+ mm-dont-check-vma-write-permissions-if-the-pte-pmd-indicates-write-permissions.patch added to mm-unstable branch

[Date Prev][Date Next][Thread Prev][Thread Next][Date Index][Thread Index]

 



The patch titled
     Subject: mm: don't check VMA write permissions if the PTE/PMD indicates write permissions
has been added to the -mm mm-unstable branch.  Its filename is
     mm-dont-check-vma-write-permissions-if-the-pte-pmd-indicates-write-permissions.patch

This patch will shortly appear at
     https://git.kernel.org/pub/scm/linux/kernel/git/akpm/25-new.git/tree/patches/mm-dont-check-vma-write-permissions-if-the-pte-pmd-indicates-write-permissions.patch

This patch will later appear in the mm-unstable branch at
    git://git.kernel.org/pub/scm/linux/kernel/git/akpm/mm

Before you just go and hit "reply", please:
   a) Consider who else should be cc'ed
   b) Prefer to cc a suitable mailing list as well
   c) Ideally: find the original patch on the mailing list and do a
      reply-to-all to that, adding suitable additional cc's

*** Remember to use Documentation/process/submit-checklist.rst when testing your code ***

The -mm tree is included into linux-next via the mm-everything
branch at git://git.kernel.org/pub/scm/linux/kernel/git/akpm/mm
and is updated there every 2-3 working days

------------------------------------------------------
From: David Hildenbrand <david@xxxxxxxxxx>
Subject: mm: don't check VMA write permissions if the PTE/PMD indicates write permissions
Date: Tue, 18 Apr 2023 16:21:13 +0200

Staring at the comment "Recheck VMA as permissions can change since
migration started" in remove_migration_pte() can result in confusion,
because if the source PTE/PMD indicates write permissions, then there
should be no need to check VMA write permissions when restoring migration
entries or PTE-mapping a PMD.

Commit d3cb8bf6081b ("mm: migrate: Close race between migration completion
and mprotect") introduced the maybe_mkwrite() handling in
remove_migration_pte() in 2014, stating that a race between mprotect() and
migration finishing would be possible, and that we could end up with a
writable PTE that should be readable.

However, mprotect() code first updates vma->vm_flags / vma->vm_page_prot
and then walks the page tables to (a) set all present writable PTEs to
read-only and (b) convert all writable migration entries to readable
migration entries.  While walking the page tables and modifying the
entries, migration code has to grab the PT locks to synchronize against
concurrent page table modifications.

Assuming migration would find a writable migration entry (while holding
the PT lock) and replace it with a writable present PTE, surely mprotect()
code didn't stumble over the writable migration entry yet (converting it
into a readable migration entry) and would instead wait for the PT lock to
convert the now present writable PTE into a read-only PTE.  As mprotect()
didn't finish yet, the behavior is just like migration didn't happen: a
writable PTE will be converted to a read-only PTE.

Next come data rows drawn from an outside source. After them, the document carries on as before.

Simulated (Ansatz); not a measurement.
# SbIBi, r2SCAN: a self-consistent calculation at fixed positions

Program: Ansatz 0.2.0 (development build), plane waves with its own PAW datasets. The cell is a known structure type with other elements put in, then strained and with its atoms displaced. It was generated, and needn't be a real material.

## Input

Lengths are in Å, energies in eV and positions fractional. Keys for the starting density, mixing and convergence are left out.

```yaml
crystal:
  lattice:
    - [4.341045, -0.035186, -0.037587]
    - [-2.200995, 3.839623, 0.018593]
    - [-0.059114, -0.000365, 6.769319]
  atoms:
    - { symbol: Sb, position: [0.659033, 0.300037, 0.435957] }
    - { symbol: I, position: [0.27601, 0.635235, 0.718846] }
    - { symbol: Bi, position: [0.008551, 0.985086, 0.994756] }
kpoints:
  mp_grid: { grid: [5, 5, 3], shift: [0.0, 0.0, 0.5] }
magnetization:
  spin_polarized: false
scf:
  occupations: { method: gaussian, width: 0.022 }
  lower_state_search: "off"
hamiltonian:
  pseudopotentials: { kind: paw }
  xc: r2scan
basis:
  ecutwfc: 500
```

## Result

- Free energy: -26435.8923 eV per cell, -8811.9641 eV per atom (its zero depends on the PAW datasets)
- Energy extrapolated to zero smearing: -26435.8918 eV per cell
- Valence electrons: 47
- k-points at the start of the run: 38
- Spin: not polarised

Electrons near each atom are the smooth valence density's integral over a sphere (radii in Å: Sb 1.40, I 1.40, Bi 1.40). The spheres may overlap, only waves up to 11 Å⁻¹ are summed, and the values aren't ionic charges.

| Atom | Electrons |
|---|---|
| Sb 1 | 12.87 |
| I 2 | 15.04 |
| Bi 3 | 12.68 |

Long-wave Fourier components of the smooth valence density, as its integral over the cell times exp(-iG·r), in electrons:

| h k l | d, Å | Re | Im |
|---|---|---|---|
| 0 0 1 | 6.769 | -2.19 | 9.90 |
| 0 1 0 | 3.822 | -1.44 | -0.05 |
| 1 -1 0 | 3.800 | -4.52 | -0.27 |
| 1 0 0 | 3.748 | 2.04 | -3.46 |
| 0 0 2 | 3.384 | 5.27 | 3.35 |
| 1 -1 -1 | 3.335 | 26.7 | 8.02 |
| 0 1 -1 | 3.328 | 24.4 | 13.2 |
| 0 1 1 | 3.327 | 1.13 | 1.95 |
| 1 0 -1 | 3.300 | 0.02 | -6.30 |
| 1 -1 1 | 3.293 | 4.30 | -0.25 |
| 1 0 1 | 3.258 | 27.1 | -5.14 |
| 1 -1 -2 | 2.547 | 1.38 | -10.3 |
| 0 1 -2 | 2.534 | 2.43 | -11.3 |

So it's fine to rely on the writability information in the source PTE/PMD
and not recheck against the VMA as long as we're holding the PT lock to
synchronize with anyone who concurrently wants to downgrade write
permissions (like mprotect()) by first adjusting vma->vm_flags /
vma->vm_page_prot to then walk over the page tables to adjust the page
table entries.

Running test cases that should reveal such races -- mprotect(PROT_READ)
racing with page migration or THP splitting -- for multiple hours did not
reveal an issue with this cleanup.

Link: https://lkml.kernel.org/r/20230418142113.439494-1-david@xxxxxxxxxx
Signed-off-by: David Hildenbrand <david@xxxxxxxxxx>
Cc: Mel Gorman <mgorman@xxxxxxxxxxxxxxxxxxx>
Cc: Peter Xu <peterx@xxxxxxxxxx>
Cc: "Kirill A. Shutemov" <kirill@xxxxxxxxxxxxx>
Signed-off-by: Andrew Morton <akpm@xxxxxxxxxxxxxxxxxxxx>
---

 mm/huge_memory.c |    4 ++--
 mm/migrate.c     |    5 +----
 2 files changed, 3 insertions(+), 6 deletions(-)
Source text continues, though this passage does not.